Blur Digital Boundaries (with Ninjas)

This week’s topic is one of my favorites: the intersection of the digital world with the physical.  I’ve discussed this topic many times before (check out my “digital space” tag for more) but today’s especially exciting because it involves ninjas!

Close up of ninja mask

courtesy flickr/Reyes

Sorry, not that kind of ninja.   I’m talking about the technological equivalent, a nifty device called the Ninja Block, now in development (hat tip to Singularity Hub for picking up on this).  This tiny computer is potent, flexible and bristling with sensors.   What’s most exciting is the design philosophy behind it, which has the potential to completely redraw the border between the digital world and the physical world.

What exactly does this plain-looking box do?  It takes input from something, and then provides some kind of output, according to rules that you define.  Conceptually simple, but flush with potential.

Small pink box with a ninja on it

Follow the Rules

If you’ve ever used the service If This, Then That, you know how it works.  IFTT lets you coordinate among your various social networks and internet tools, by creating conditional statements.  For example, you could create a rule that says “If I post a picture to Facebook, then store it in my Dropbox account as well.”  IFTT would then carry out this command every time the criterion is met.

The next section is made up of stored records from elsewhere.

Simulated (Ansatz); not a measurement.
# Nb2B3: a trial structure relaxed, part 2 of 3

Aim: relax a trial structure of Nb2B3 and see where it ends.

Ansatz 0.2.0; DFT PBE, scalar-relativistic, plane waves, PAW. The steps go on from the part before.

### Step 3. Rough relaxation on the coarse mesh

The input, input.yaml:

Ninja Blocks follow the same sort of rule structure, with one key difference: A Ninja Block can attach to physical inputs and outputs, as well as digital.  “If someone rings my doorbell, then send me a message.”

Objects Getting Online

In short, as its creators describe it, it’s “the internet of things for the rest of us.”  As I’ve written about here, more and more things like ovens, cameras, and cars are connecting to the internet every day.  This is turning the internet into a common meeting ground for physical devices of all types, all over the world.  This “Internet of Things” opens up many new and complex possibilities for interconnection.

The staggering idea behind the Ninja Block is to allow anything to join in on the fun, regardless of whether it’s designed to.  And regardless of whether you have any programming skills.  Watch the team pitch their product on kickstarter:

One use they mention is as a security device: You could connect your Ninja Block to a camera, a motion sensor and the internet, then create a rule.  “If motion sensor is triggered, then take a photo and send it to me via Twitter.”

But that’s just the beginning.  Once these are perfected, the input and output could be anything you like, whether physical or digital; you could theoretically create any number of interesting rules for any purpose.

Do It Yourself

For ideas, mix-and-match something from column A with something from column B:

Column A: If…

  • The temperature hits 70
  • My train is running late
  • The pollen count is high
  • My favorite TV show comes on
  • My ex-girlfriend sends me a message
  • I receive a package
  • I speak a command
  • I send a text message

Column B: Then…

  • send me a Tweet
  • email my wife
  • post it to Facebook
  • turn down the thermostat
  • turn on a lamp
  • turn on my oven
  • reset my alarm clock

Social networks link to the real world

Revolution in the Making

Here’s why I think the design philosophy of Ninja Blocks is so revolutionary.  These are made to be:

  1. Flexible.  Change their function whenever you wish, make any connections you desire.  The hardware and software are fully open-source.
  2. Modular.  You can buy one, or a hundred.  Add new blocks and devices as needed.
  3. Easy to use.  Even for non-experts, the idea of a conditional rule is very intuitive.  This will allow them to become popular more quickly.
  4. Foundational.  I believe this will be one of those technologies whose value increases over time, as more and more uses are found for it.

When you get right down to it, the Ninja Block (or its eventual successor) is nothing less than the mortar between the bricks of the Internet of Things.  It’s the conceptual glue that will one day connect all the sensors and devices in the world to each other, and to our digital lives.

And just about anyone can grab one and put it to any use they can think of.  What would you do if you had one of these?  Or a hundred?  Or am I getting excited over nothing?  Share your thoughts below.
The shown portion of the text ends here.